Saturday, May 22, 2010

Is the Profiling Charge Trivial?

Steve Hays of Triablogue: Victor Reppert has made a shocking discovery. Thankfully, it took a man of his philosophical acumen to ferret this out. Reppert just discovered that laws disproportionately impact lawbreakers. Yes, you heard me right. Laws discriminate against outlaws. They have the insidious potential to single out non-law abiding citizens.

For example, laws against drunk driving single out drivers. By contrast, laws against DUI don’t profile joggers or swimmers–only drivers.

It’s appalling that in this day and age we still have such pernicious laws on the books. Time to stage a protest. Riot in the streets.


My reply: Hence, if a law is typically broken by a certain group, that group will on one level be disproportionately affected by the law. So the mere fact of disproportionate impact doesn't show that there is any invidious profiling.

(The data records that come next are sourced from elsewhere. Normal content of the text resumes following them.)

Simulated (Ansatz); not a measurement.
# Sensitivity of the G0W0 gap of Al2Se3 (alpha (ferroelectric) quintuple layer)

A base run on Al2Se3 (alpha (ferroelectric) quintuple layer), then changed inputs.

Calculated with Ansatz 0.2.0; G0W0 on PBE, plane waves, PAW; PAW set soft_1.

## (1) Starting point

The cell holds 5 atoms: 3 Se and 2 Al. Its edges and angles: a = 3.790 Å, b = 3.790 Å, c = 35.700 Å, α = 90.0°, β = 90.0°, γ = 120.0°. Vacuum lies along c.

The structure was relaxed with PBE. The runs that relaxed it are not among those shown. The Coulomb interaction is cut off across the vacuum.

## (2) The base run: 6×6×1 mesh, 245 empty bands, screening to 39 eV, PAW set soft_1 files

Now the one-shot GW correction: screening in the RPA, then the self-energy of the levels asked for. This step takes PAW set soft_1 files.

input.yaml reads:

However, it is possible that a law might have a disproportionate impact of one group as opposed to another that affects people who don't break the law. In other words, if a law, say, the law against illegal border-crossing, is violated by Hispanics far more than any other group, then if we try to catch them, there will of course be a completely benign disproportionate impact.

However, that doesn't dispel all objections to profiling, as some people seem to think that it does. It might turn out that a law not only affects law-breaking Hispanics, but also law-abiding Hispanics. If, let's say, the Maricopa County Sheriff were to perform a "crime sweep" in largely lower-class Hispanic areas as a sort of fishing expedition for illegal immigrants, using other statutes as a pretext for making stops that might lead to a paper check and a possible deportation, what we will find is that many law-abiding Hispanics will be caught in the net. Even if the vast majority of illegals are Hispanics, the majority of Hispanics are here legally.

Now, we can argue from here that the disproportionate impact on law-abiding Hispanics as opposed to law-abiding Anglos and African-Americans is a price worth paying to crack down on illegal immigration. That would be another argument. However, the implicit argument in this kind of statement, that the charge of racial profiling is invariably trivial, doesn't work.

2 comments:

Anonymous said...

Then again, your problem is not with the law, but that you don't trust the police to enforce it correctly.

Blue Devil Knight said...

Victor is right. Once again I am unimpressed with this "triablogue" which I am only familiar with through Victor's quotes :)

Again a lot of people cheerleading Arizona are conflating P(H|I) and P(I|H) (where I is 'is illegal' and H is 'is hispanic'). Unfortunately most of the people doing this won't even understand what I just said, and it is Saturday morning and I need to go build a closet. :)

Note I'm not saying I think Arizona is wrong. I'm agnostic. I think the discussion in this thread actually we were starting to make some progress. I just discovered DL's responses, and frankly will need to think about it, but unfortunately that post in the netherland of 'blog posts more than a week old', but really I think we were starting to get into more details and finding important variables causing the real disagreement.